Politics

Venezuelans celebrating Maduro’s capture reveals the inadequacy of anti-imperialist rhetoric

By Francisco Llinás Casas, University of Edinburgh, and Erick Moreno Superlano, University of Oxford

Maduro’s capture underscores the inadequacy of outdated ideological frameworks and exposes a bitter reality: in the face of the ineffectiveness of global institutions, political change in Venezuela has ultimately come to depend on the force and strategic interests of superpowers.

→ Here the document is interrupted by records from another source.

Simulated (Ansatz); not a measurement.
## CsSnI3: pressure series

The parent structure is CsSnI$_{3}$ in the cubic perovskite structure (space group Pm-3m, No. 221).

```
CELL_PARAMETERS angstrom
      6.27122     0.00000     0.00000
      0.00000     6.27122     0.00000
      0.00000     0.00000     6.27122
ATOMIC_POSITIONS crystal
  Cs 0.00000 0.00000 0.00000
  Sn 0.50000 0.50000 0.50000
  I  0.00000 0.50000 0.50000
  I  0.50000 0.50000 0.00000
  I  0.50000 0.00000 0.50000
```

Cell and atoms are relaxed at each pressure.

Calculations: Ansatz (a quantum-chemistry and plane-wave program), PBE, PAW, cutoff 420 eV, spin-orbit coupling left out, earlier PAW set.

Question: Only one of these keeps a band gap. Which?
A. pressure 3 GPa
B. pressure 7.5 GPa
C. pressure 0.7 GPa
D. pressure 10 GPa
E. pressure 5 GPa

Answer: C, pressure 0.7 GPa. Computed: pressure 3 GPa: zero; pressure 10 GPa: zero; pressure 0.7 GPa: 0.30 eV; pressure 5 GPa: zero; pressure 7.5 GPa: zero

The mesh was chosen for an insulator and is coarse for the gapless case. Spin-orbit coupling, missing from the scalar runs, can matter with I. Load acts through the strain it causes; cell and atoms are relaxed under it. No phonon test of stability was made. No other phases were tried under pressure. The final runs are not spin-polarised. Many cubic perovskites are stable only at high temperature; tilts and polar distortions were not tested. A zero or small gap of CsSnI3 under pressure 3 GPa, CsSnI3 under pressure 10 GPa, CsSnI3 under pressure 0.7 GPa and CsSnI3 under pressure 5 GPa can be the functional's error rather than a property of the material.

In front of the Brooklyn courthouse where Nicolás Maduro was to be charged on the 5th of January, anti-Trump protestors, holding banners that read “hands off Venezuela” and “free Maduro,” clashed against a group of Venezuelan migrants celebrating the capture of the dictator. Both groups were waving Venezuelan flags, though for opposing reasons. These kinds of protests have become commonplace in many cities of the world over the last few days. In the UK, for example, Jeremy Corbyn has repeatedly delivered speeches next to Venezuelan flags condemning US’s actions – including a recent online event with the regime’s ambassador to the UK, Felix Plasencia, advocating for Maduro’s release. Equally ubiquitous on digital media are videos of Venezuelans around the globe approaching the pro-Maduro lines, trying to find a co-national among them but unable to do so. Many Venezuelans feel frustration at the sight of anti-imperialist demonstrations, where their national flag is waved against Trump but Venezuelans’ opinions are unheard. While those like Corbyn see US recent actions as a violation of international law, for Venezuelans, international legislation has failed to support their fight for democratic change under authoritarian rule. This confrontation between Venezuelans and anti-interventionist protestors requires from us to complexify ideas around self-determination, and the adequacy of invoking international law and anti-imperialism as a way of protecting sovereignty.

Since January 2024, we have been conducting research on Venezuelan migration in the US, particularly in New York and Florida. Since the strikes on Saturday 3rd, we have been talking to our interlocutors as well as people in Venezuela about what is going on in the country. Venezuelans across the globe had taken to the streets to show their cautious hope in the face of Maduro’s arrest. However, in Venezuela, the regime continues to exist with its mechanisms for social repression. Fear of expressing any form of celebration inside the country is strong, as it might lead to charges of treason. “We are happy, of course, but colectivos [armed militias] and SEBIN [the regime’s intelligence agency] are out,” one of our interlocutors in Venezuela told us. “I don’t even dare to hang a flag outside my window.”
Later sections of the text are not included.